She returned to EOU in 2017. As she observes the everyday objects that surround her, she said she is inspired by their simplicity and functionality. Her family life also influences Bradbury’s work. Large chairs and blankets create forts. Masks change one’s character in times of play, and a tree represents her core, as well as capturing a fantasy-like aspect of play.
Ceramic sculpture detail, “another blue belt,” 2018 ceramic, cotton thread, papier-mâché and paint 15” x 60”
Desmond was born in New York state to parents who had a penchant for roaming. Following a relocation to New Mexico, she spent her childhood on airplanes, returning home to visit family whenever possible. Desmond spent many hours with her head in the clouds voyaging to parts both known and unknown. She said she may have a fair amount of roving wanderlust in her blood, thanks to a Hungarian grandmother.
Desmond’s wearable ceramic work is derived from her journeys, both literal and figurative, and is a flight into fanciful places others may not yet be able to see. It is an escape from what existed in the past, part functional costuming and part breakable adornment of the human figure. She said her work is an imaginative leap into the future and an expression of what it means to break free from adversity.
“Oil Field,” 2018 ballpoint pen on wood 9” x 12” x 1.25”

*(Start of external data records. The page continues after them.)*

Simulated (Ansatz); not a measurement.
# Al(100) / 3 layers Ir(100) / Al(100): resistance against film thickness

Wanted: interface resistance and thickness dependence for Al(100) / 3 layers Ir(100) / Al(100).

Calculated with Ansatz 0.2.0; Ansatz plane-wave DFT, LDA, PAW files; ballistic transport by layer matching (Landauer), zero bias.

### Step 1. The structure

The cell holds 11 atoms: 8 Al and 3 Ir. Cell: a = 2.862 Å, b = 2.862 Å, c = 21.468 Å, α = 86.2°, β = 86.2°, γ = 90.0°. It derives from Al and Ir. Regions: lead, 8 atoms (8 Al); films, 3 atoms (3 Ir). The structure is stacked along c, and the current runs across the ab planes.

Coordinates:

Garcia grew up in Gardena, Calif. and said his inspiration stems from a childhood fascination with comic books. From an early age, Garcia pursued an interest in illustration. On the weekends, he religiously watched cartoons before assisting his father in the family’s construction business.
His father’s work in residential construction directly influenced Garcia’s artistic development, both stylistically and in terms of the materials Garcia utilizes in his work. Garcia’s artwork consists of ballpoint pen drawings on wood, integrating this familiar medium into a broader context and expanding the potential of a common desk pen.
While Bradbury’s, Desmond’s and Garcia’s works appear to be significantly different conceptually and stylistically, notable similarities tie their work together.
“All three artists draw from a well of youthful experiences in order to process and delineate an ongoing exploration and synthesis of what they observe and interpret about the world around them,” Desmond said. “This idea of ‘Perspective’ is the unifying thread that shows a relationship between their different past experiences and how it relates to their current physical and emotional environments.”